An abundance of penguins blocked beach access at Paulet Island, our intended morning destination, but with just an hour’s further transit Tay Head offered both walks and the chance to explore ice both sculpted and tabular. As Joinville Island’s glaciers recede and reduce the weight of ice on the land, a number of raised gravel steps are now exposed, signifying the historic beach edge. Crossing these terraces, we roamed freely to view Weddell seals, calving tidewater glacier faces, and an Adélie penguin colony on the headland. Alternating groups cruised among the ice, at times angular, polished, and brilliant blue.
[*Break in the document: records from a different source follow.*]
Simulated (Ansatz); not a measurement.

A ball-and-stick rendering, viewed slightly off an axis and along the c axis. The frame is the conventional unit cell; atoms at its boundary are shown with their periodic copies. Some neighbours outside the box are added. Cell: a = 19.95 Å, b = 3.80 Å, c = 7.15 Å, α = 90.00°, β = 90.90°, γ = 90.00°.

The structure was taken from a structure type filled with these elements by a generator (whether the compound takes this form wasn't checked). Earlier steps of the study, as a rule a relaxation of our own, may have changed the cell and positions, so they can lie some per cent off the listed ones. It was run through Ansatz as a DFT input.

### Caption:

The fog rolled in just as we arrived at Heroina Island, part of the Danger Island group that forms the far eastern point of the Antarctic Peninsula. Undeterred, we boarded Zodiacs to cruise along the shoreline. Over 750,000 pairs of Adélie penguins nest here, greater than half the entire population of this species across the Antarctic Peninsula region, thus a diversity of colony-associated behaviors were on display. Individuals trudged up the snow on return to the nest while others leapt up onto, walked over, and dove off grounded icebergs blocking their typical pathway to the sea. Raucous calls and plenty of squabbles showcased the bold, gregarious Adélie character. Leopard seals in the shallows kept a watchful eye for unsuspecting penguins, a favorite snack, and we witnessed other seabirds dining on the aftermath of such an attack. With hot chocolate in hand, we watched Antarctica’s massive, awe-inspiring tabular icebergs fade into the distance as we sailed north towards Elephant Island overnight.